The Amazing Power of Faith
By WizenedSage (Galen Rose) ~
Religious faith is arguably the most powerful force available to man. With it, according to scripture, he can achieve anything, even the impossible. Faith enabled the 9/11 terrorists to believe there were several dozen virgins waiting for them in heaven. Faith enabled the Heaven’s Gate followers to believe they were highly evolved spiritually and that a space ship trailing Hale-Bopp comet was coming to spirit them away to a trans-human state. Faith enabled the Aztecs, Mayans and many other cultures to believe their human sacrifices would sustain the universe, guarantee good harvests, and/or allow them to prevail over their enemies. Faith enabled Harold Camping’s followers to believe that May 21, 2011 would be judgment day.
Jesus spoke repeatedly of the power of faith. “… blessed are those who have not seen and yet have believed.” (John 20:29) And, "I tell you the truth, if anyone says to this mountain, 'Go, throw yourself into the sea,' and does not doubt in his heart but believes that what he says will happen, it will be done for him. Therefore I tell you, whatever you ask for in prayer, believe that you have received it, and it will be yours.” (Mark 11:23-24)
No, scientific experiments have not been able to confirm the truth of these statements, but isn’t it an even greater accomplishment of faith that hundreds of millions of people believe they are true anyway? Doesn’t that conclusively demonstrate the enormous power of faith, that millions can still believe something despite the failure of experiment and a complete lack of evidence?

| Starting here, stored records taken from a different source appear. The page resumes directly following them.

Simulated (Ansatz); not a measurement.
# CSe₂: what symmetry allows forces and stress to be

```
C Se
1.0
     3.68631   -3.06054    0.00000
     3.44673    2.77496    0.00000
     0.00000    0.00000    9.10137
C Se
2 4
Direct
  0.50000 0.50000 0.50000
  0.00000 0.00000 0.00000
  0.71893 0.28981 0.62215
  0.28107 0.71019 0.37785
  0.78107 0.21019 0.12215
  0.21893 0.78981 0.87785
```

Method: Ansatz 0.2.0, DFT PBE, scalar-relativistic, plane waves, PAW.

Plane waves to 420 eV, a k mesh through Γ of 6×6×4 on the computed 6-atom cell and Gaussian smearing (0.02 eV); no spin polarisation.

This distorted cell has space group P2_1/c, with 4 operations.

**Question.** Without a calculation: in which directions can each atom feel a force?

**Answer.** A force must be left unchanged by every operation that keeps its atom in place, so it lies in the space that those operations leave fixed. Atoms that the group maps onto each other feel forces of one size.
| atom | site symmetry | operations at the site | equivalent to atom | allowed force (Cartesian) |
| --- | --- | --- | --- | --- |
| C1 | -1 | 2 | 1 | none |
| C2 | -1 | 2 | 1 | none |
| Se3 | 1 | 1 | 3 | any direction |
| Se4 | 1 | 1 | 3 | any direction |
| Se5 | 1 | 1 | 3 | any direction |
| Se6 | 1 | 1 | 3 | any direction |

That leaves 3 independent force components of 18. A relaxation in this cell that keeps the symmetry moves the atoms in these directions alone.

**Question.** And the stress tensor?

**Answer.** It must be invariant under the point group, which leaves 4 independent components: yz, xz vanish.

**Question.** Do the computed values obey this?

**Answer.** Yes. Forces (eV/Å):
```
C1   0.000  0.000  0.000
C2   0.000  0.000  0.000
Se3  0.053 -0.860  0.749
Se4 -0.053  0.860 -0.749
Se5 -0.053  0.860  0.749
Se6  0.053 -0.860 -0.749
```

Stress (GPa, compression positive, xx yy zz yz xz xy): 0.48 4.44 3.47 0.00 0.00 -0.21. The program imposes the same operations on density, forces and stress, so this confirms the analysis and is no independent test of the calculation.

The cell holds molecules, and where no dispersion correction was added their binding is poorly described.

And, when that mountain doesn’t budge, the faithful will see in that the proof they seek that the Lord works in mysterious ways; if god created human intelligence but doesn’t want us to use it to confirm his existence, isn’t that mysterious?
In fact, as some theologians have testified, Christianity absolutely demands faith because the evidence to prove its foundational premises does not exist. As Bishop Hilarion Alfeyev of the Orthodox Church has written, “‘Unless I see I will not believe.” This is how people who demand from us logical, tangible proof of the Christian faith often answer us, the faithful. But there are not and cannot be such proof, for the Christian faith is beyond the grasp of rational thought . . . Nothing in the Christian faith, be it the existence of God, the resurrection of Christ or other truths, can be proven logically: one can only accept them or reject them on the basis of faith.” Voltaire said much the same thing nearly 300 years ago: “Faith consists in believing when it is beyond the power of reason to believe.”
St. Augustine wrote: “Faith is to believe what you do not see; the reward of this faith is to see what you believe.” Clearly, Augustine understood the message of the Bible, that blind faith must precede religious belief. Bishop Alfeyev concurs, “Of course, in the age to come we will see Christ face-to-face, but this is just another thing that we must believe in! For the time being we have been given the inner experience of the risen Christ, an experience that is stronger than any logical proofs or any physical “seeing”.” These exalted religious teachers are telling us that if we focus exclusively on what we wish to “see,” then given time and a dedication to prayer, we will see whatever we wish to see. It is as Peter Pan said about flying; it only works if you have faith. If faith lets you “see what you believe,” then you can create your own reality without troubling about what is real or not real. Perhaps Nietzsche was onto something when he wrote, “Faith is not wanting to know what is true.”
Nothing in the Christian faith, be it the existence of God, the resurrection of Christ or other truths, can be proven logically: one can only accept them or reject them on the basis of faith. Bishop Alfeyev adds, “The skeptical mind of contemporary man says: “Unless I see I will not believe”. But we say: “I believe even though I do not see”. If everything in religion were visible, tangible and provable, why and in what would we need to believe? If there were not any mysteries in religion, how would it be different from everything else in our earthly life?” Isn’t he saying that it isn’t worth much if it doesn’t require faith to believe? How much better is it then, if your belief is without evidence? Outside of the scriptures, there is no authenticated historical proof that Jesus even existed since no historian of his time ever mentioned him. Doesn’t this just add to the mystery? How much greater of an achievement it is to believe in the written details of Jesus’ life when we can’t even prove that he existed!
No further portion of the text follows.